MARK SADOSKY, Equity Residential: When you tour properties, it's always refreshing when you [connect] with our maintenance people, who often can name most of the residents in a property. [Or] they'll say, "I don't know her name, but she's in 101B."

How have the customer service expectations of residents changed? Some say the average person is not as civil and polite as they might have been in the past.

SMITH: I don't think the residents have changed that much. I think their needs have changed. A lot of that is driven by technology. We get a lot more packages than we used to [because of online shopping], and we have to keep our business centers more up to date. But what I hear from my team is that there's always something that initiates a move, whether it's a job, a marriage, a divorce, the death of a spouse, or something else, and so what people are looking for is connections. That's what they value the most: the ability to pop into your clubhouse, grab a cup of coffee and a cookie, and make a human connection.

What specific programs have you established to deliver the type of customer service you expect for your residents?

TODD POPE, Simpson Property Group: We established our own credo of customer service with guiding principles. Some of our regionals and properties get together weekly or so for morning coffee to discuss [customer service expectations]. We encourage folks to let us know when they get a nice letter or compliment; we share [that feedback] with everyone via email each Monday. Our emphasis on the program has receded a bit, but I think that's a good thing, because you would [prefer that employees not just respond to a specific customer service program], but [just provide good service as] they do their jobs every day.

What results have you seen?

POPE: We started doing this at the same time as we began surveying our residents through CEL & Associates, and we've seen our scores go up each year. We've also won their "A list" award for the highest service score for our size company for the past two years. (We've gotten our response rate up to 37 percent as well, so we feel like we're getting an excellent cross-section of residents.) We've also made a portion of our incentive compensation for everyone from the maintenance supervisors to community managers and on up to me dependent on how we do on our CEL scores.

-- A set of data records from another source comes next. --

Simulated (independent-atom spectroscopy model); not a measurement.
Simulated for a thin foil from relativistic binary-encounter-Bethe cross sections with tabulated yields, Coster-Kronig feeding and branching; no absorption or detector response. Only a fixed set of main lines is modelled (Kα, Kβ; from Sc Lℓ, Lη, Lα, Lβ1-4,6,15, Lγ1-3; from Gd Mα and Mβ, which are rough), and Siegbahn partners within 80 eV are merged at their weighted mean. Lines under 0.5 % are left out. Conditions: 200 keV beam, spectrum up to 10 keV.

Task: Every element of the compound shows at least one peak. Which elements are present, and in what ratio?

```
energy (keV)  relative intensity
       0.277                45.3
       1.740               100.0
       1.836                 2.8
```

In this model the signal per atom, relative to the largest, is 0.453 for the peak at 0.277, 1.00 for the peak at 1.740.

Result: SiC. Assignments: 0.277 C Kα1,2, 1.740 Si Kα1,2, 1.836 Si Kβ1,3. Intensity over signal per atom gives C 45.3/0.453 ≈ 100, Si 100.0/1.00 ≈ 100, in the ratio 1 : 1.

SADOSKY: We're embarking on the implementation of an enterprise-wide system that will address not only on-site leasing, maintenance, procurement, and yield management, but will also include tracking maintenance calls, timing, and so forth. ... For us, the big [project] over the next 12 months will be centralizing our data so it can be at everyone's fingertips. We're also upping the number of computers at every location so every employee has access to a computer. Don't get me wrong–I don't mean to keep coming back to technology, because technology is only one piece. Without hiring the right people, training the right people, and continually working with the right people, technology will only see limited success.

SMITH: We are [focusing on hiring]. I'm fascinated by Enterprise Rent-A-Car, because they are pretty consistent throughout the country [in terms of customer service]. I've rented a lot of cars from them, and they are fun. They are also one of the top hirers of college students across the country. We're trying to learn from what they do so we can attract more college grads that are looking for a career. ... We also do a lot of surveys. We just did our first electronic survey, which was pretty successful. We're measuring not only how people are rating us, but how they rate us relative to how important they feel the particular item is. That's been a big eye opener.

Can you give an example?

SMITH: A surprising thing to us was the relevance they placed on the interiors of their apartments. Regardless of whether the property was a class B or class A, the finishes and interiors were very important to residents. On a scale of 1 to 5, they might have rated them a 4.5, and then they rated how they felt about their own apartment. We asked questions with regards to service, courtesy and professionalism, response time, and problem resolution. It's been instrumental in giving us guidance in what we want to do.

Did you learn anything?

SMITH: We learned that we need to spruce up our apartments! We're in Washington, D.C., where the housing prices are so high–anyone in California has the same issue–and so people are in apartments longer than they want to be. They'd like to buy a house, but they're not getting there. So they're watching their friends buy houses or condos, and they're looking at Restoration Hardware and Pottery Barn catalogs, and that's what they want their apartments to look like. We were a little surprised–we were looking for ways to improve our service, and we realized what we need to do is replace our appliances! But that's all about listening to your customers.